The Department of Justice’s Office for Victims of Crime (OVC) provides services and support for crime victims across the US. For 2018, Congress has appropriated $77M for meeting the comprehensive needs of human trafficking survivors, an increase of $32M from 2017.. And yet, OVC has chosen to limit, rather than expand, access to justice for trafficking survivors.

With shocking regularity, traffickers force their victims to commit crimes as part of the trafficking scheme. A National Survivor Network report found that over 90% of survivors surveyed had been arrested, almost half of those had been arrested more than 9 times. These criminal records continue and compound the abuse and exploitation, even after survivors have physically escaped. With each background check conducted by an employer, landlord, or school; survivors experience the shame, fear, and denial of independence of the trafficking experience. They can be left homeless and unemployed, and without access to education; and vulnerable to new forms of abuse and exploitation.

While law enforcement and prosecutor offices across the country are now screening for trafficking, and reducing the chance that victims will be prosecuted, these old records continue to marginalize and punish trafficking survivors. Luckily, more than 30 states have vacatur or expungement laws to allow trafficking survivors to clear these records, and their path to independence. In 2015, OVC funded the Survivor Reentry Project to provide training and technical assistance to attorneys to increase access to vacatur and expungement for trafficking survivors.

Shockingly, however, OVC has declared that FY18 funding cannot be used to represent survivors in vacatur and expungement cases, even as OVC continues to fund the Survivor Reentry Project to train lawyers to take these cases.

Freedom Network USA, the largest alliance of trafficking providers and advocates in the US, has raised the alarm with a broad array of stakeholders and advocates.

Today, we have delivered 4 letters to OVC, urging them to reverse this harmful policy.

Additionally, the American Bar Association submitted this letter and we understand a letter was submitted by the members of the House of Representatives.

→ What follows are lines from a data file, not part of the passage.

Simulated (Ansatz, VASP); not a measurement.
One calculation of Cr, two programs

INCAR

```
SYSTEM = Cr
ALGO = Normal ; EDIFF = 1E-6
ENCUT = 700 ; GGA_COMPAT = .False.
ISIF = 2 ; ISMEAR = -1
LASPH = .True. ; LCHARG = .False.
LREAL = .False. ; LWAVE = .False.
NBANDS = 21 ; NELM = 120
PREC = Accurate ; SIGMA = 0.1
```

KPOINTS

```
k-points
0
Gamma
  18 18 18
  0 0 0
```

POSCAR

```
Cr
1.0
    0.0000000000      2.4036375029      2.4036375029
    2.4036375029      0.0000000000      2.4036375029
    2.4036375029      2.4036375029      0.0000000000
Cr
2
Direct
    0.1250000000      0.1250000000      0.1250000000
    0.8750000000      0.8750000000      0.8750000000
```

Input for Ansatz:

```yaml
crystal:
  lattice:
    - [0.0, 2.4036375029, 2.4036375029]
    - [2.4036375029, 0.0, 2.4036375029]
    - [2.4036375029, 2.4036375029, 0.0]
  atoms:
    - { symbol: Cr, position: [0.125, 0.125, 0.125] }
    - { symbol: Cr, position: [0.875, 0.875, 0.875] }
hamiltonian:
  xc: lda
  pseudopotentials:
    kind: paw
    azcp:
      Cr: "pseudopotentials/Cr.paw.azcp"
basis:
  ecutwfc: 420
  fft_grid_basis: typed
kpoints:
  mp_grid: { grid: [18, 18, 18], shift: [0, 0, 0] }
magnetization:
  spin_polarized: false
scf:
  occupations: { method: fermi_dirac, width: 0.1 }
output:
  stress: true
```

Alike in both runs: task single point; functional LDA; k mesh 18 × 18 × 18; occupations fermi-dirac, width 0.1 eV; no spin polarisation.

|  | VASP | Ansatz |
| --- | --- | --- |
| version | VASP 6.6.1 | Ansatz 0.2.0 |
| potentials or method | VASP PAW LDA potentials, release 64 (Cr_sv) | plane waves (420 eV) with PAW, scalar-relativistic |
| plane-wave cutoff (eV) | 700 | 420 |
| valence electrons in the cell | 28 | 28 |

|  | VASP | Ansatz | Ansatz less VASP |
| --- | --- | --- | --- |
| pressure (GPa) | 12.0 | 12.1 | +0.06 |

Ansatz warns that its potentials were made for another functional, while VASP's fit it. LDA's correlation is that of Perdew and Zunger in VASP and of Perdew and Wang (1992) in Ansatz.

Vacatur and expungement are critical to the recovery and growth of survivors. They allow justice systems to correct the record, and to recognize these individuals as survivors, not perpetrators, of a crime. We hope that OVC is persuaded to uphold its motto of “Justice for Victims. Justice for All” by removing this limitation from the FY18 human trafficking grants and supporting a full measure of justice for trafficking survivors.